Выбрать главу

At one point during the pretend sleepover, I made all the boys laugh by asking which of the girls had the best BJ’s. I didn’t understand why they were laughing, but I enjoyed the boys’ attention. When one of the girls told the teacher, no matter how much I cried and argued my innocence, Mrs. Chance issued me a demerit for using foul language. She said, “You’re lucky I’m not calling your parents,” but that’s what I wanted most in the world: for my mother to exonerate me, for my father, the Midwestern all-American, to tell me what I had done wrong.

3. Drew Reuter, the boy across the street, was obsessed with professional wrestling. His favorite wrestler was a face-painted, arm-tasseled bodybuilder named Ultimate Warrior. Drew owned all the action figures, and let me play with every one of them except for the Warrior. We played in his front lawn, where the toys stood as tall as the wildest tufts of crabgrass. I was eleven years old and he was twelve when he asked if I wanted to play with Warrior. I said, “Heck yeah.” He pulled his penis from his shorts and said he’d let me play with Warrior if I licked him. Some other boy might’ve called him queer or punched him, but I felt my own erection forming. I remember thinking the penis and the stomach must be connected, because as my erection grew, my stomach shrank, turned hollow as the plastic muscles of the action figures. Now and then a car passed, and I timed my lick perfectly between them. Drew wanted more than the one lick, and I obliged. Soon he moved to his mother’s house, and we never played together again.

4. Otherwise, I had exactly zero sex in the Antelope Valley.

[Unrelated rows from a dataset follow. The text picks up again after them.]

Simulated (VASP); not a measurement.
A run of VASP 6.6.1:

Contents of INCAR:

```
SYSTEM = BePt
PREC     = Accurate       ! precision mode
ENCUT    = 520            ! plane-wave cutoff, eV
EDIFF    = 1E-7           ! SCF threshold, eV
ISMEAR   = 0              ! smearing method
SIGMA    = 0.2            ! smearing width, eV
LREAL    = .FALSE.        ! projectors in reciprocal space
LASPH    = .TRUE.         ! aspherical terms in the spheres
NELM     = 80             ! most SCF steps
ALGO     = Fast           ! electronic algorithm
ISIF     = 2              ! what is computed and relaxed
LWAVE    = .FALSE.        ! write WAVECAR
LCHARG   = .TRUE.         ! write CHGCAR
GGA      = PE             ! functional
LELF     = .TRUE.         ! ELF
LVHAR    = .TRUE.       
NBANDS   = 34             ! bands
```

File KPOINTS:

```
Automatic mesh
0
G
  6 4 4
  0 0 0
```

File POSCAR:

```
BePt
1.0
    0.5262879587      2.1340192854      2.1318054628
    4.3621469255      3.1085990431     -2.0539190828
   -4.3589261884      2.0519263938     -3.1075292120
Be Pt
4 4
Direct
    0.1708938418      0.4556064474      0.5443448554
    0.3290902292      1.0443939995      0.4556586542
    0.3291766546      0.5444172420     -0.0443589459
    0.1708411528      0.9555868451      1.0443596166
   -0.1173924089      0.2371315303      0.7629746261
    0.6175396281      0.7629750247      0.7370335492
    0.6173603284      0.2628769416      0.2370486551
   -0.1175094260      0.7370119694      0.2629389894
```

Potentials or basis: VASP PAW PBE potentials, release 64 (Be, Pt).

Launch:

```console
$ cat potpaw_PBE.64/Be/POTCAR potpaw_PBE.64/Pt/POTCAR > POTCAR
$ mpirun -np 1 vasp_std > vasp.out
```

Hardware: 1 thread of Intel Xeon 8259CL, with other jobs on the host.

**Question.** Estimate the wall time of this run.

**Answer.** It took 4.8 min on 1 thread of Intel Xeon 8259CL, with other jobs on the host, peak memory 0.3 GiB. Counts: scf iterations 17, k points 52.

5. When my sister was a sophomore in high school, and I was in the sixth grade, she waited until my parents were at work to bring home a boy named March. He was pale as a used golf ball and had recently shaved his head with a Bic razor. I could make out two fresh, bloody nicks at the back of his skull. When I caught him and my sister kissing on the patio swing in the backyard, Jean yelled at me to mind my own business. March told her I hadn’t done anything wrong. This — a boy standing up for me — made me like him. When Jean went to the bathroom, he pulled me aside and said, “One day, you’ll be a dude trying to get some pussy, and some little brother’s going to get in your way.” He laughed. Then he asked, “Want to see my tattoos?” He lifted his shirt, and I saw a purple big-wheeler along his smooth white rib cage, a pair of crossed pool cues over a flaming eight ball, and a set of initials that read NLR. I asked what these stood for. “My crew,” said March. “My motherfucking crew, man.”

6. The Nazi Low Riders tried to indoctrinate my sister. This is cheating — I didn’t know this until after I left. March tried to tattoo Jean with a homemade needle, and my sister, from his couch, kicked him in the teeth and ran away.

7. When I was ten, the only objects that really belonged to me were a few books and magazines, some video games, and a baseball signed by two famous and rich Dodgers. My dad had taken me to a convention center to get the ball signed, and when one of the famous and rich Dodgers asked what position I’d go on to play in the big leagues, I told him, “Home,” which made everyone laugh. My dad explained how we were just getting me started in the game, and that although I had a lot to learn, I seemed to love it and that’s all that matters, isn’t it?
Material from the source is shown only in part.